I have some rough intuitions about the purpose of MIRI's agent foundations agenda, and I'd like to share them here. (Note: I have not discussed these with MIRI, and these should not be taken to be representative of MIRI's views.)
I think there's a common misconception that the goal of agent foundations is to try building an AGI architected with a decision theory module, a logical induction module, etc. In my mind, this is completely not the point, and my intuitions say that approach is doomed to fail.
I interpret agent foundations as being more about providing formal specifications of metaphilosophical competence, to:
- directly extend our understanding of metaphilosophy, by adding conceptual clarity to important notions we only have fuzzy understandings of. (Will this agent fall into epistemic pits? Are its actions low-impact? Will it avoid catastrophes?) As an analogy, formally defining mathematical proofs constituted significant progress in our understanding of mathematical logic and mathematical philosophy.

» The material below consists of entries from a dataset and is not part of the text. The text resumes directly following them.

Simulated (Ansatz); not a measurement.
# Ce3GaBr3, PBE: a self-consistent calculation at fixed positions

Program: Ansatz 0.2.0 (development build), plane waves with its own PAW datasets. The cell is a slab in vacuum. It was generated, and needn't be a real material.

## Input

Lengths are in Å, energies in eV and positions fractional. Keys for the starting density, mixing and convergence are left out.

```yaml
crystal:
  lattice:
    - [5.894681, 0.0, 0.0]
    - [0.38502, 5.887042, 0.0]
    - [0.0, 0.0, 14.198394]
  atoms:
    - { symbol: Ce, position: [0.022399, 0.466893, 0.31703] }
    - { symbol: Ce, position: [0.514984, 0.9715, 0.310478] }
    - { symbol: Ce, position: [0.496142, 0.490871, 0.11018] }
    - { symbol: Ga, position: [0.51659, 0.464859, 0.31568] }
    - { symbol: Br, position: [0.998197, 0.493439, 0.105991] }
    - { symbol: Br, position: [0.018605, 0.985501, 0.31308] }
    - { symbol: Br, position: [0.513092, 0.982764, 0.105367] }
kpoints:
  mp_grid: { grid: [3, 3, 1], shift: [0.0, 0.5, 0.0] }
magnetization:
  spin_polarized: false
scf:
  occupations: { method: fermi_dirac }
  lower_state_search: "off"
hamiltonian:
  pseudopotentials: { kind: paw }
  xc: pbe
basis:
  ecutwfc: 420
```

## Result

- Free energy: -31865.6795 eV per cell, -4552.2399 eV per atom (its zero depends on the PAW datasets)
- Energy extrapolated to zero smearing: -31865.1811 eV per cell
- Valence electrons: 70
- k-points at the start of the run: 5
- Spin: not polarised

- allow us to formally verify whether a computational process will satisfy desirable metaphilosophical properties, like those mentioned in the above parenthetical. (It seems perfectly fine for these processes to be built out of illegible components, like deep neural nets—while that makes them harder to inspect, it doesn't preclude us from making useful formal statements about them. For example, in ALBA, it would help us make formal guarantees that distilled agents remain aligned.)
I want to explore logical induction as a case study. I think the important part about logical induction is the logical induction criterion, not the algorithm implementing it. I've heard the implementation criticized for being computationally intractable, but I see its primary purpose as showing the logical induction criterion to be satisfiable at all. This elevates the logical induction criterion over all the other loose collections of desiderata that may or may not be satisfiable, and may or may not capture what we mean by logical uncertainty. If we were to build an actual aligned AGI, I would expect its reasoning process to satisfy the logical induction criterion, but not look very much like the algorithm presented in the logical induction paper.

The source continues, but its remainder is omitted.